Let us consider the problem of having two circles whereas one is inscribed within the other, and a third circle is constructed such that it is tangent to both the original circles.
We are given :
A point on one of the circles
Let us start with two circles below shown in green.
We add the red circle inside the large green circle keeping it outside of the smaller green circle. The red circle has been constructed using the point on the outer circle.
When adding the purple circle tangent to the larger green circle we observe that there is no tangency to the smaller circle. The purple circle is constructed to circumscribe the smaller green circle.
If we look at the loci of the centers of the purple tangent circle, what shape would be graphed? To see click HERE!
Each set of loci makes a separate ellipse.
Loci of the base of the isosceles triangle
Review the construction of the red tangent circle, the one that was externally tangent to the small green circle (above).
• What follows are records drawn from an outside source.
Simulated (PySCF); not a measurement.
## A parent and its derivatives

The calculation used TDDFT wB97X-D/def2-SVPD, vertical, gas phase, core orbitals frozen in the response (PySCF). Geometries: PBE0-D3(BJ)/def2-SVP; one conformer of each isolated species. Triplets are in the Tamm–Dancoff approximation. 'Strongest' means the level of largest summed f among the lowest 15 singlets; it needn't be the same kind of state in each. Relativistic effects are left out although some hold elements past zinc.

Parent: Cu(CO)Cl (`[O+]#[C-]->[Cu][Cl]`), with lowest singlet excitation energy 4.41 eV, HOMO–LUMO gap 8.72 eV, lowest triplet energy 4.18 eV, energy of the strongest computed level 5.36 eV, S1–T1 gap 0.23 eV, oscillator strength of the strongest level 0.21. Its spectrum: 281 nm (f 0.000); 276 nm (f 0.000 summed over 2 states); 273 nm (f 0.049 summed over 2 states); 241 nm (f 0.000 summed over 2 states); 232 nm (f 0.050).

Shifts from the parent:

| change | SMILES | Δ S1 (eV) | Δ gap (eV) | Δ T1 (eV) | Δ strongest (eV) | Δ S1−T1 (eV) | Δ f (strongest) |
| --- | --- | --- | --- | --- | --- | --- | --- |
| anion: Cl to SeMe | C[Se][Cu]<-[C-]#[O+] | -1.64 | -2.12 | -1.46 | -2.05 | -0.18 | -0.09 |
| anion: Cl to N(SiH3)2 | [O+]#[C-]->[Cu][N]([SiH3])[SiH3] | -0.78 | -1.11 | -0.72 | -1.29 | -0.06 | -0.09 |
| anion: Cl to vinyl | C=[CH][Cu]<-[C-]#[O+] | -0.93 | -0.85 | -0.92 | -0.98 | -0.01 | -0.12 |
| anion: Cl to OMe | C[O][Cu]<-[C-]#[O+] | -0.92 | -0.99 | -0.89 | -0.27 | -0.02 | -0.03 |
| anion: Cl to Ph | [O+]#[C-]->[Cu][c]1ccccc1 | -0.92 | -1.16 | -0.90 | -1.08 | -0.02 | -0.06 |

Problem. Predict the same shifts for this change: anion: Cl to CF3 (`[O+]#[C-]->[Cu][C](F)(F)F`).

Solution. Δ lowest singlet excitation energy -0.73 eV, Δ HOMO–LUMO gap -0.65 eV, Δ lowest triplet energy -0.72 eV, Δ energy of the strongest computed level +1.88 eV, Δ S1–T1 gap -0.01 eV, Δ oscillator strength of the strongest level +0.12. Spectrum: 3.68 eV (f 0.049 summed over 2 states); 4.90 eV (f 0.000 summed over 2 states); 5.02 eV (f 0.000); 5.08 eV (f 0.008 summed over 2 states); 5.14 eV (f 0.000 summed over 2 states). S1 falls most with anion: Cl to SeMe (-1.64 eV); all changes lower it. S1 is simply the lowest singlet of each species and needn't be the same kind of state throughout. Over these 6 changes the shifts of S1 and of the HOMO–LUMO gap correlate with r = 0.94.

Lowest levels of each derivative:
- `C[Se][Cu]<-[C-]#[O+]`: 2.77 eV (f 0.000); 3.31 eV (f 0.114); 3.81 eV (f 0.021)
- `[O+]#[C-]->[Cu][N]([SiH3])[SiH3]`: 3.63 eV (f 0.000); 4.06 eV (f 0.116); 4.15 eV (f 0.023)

Segment AB is the base of an isosceles triangle. It is apparent that all points on the dotted red line are equidistant from both point A and B since the line is the perpendicular bisector of AB.
Can you guess what shape would be made with the trace of the loci of the midpoint of the base of the isosceles triangle? Instead of making an ellipse, the loci of the midpoints is a ________?
(Try this and see)
To look at the locus of the midpoint of the segment, click HERE!
Notice that the locus of the midpoints of the purple circle is also the same.
The consistency of the arrangement of the points is quite interesting.
Conclusion: In summary, the loci of the centers of the tangent circles form ellipses. The loci of the midpoints of the base of the isosceles triangle (while under construction) form circles.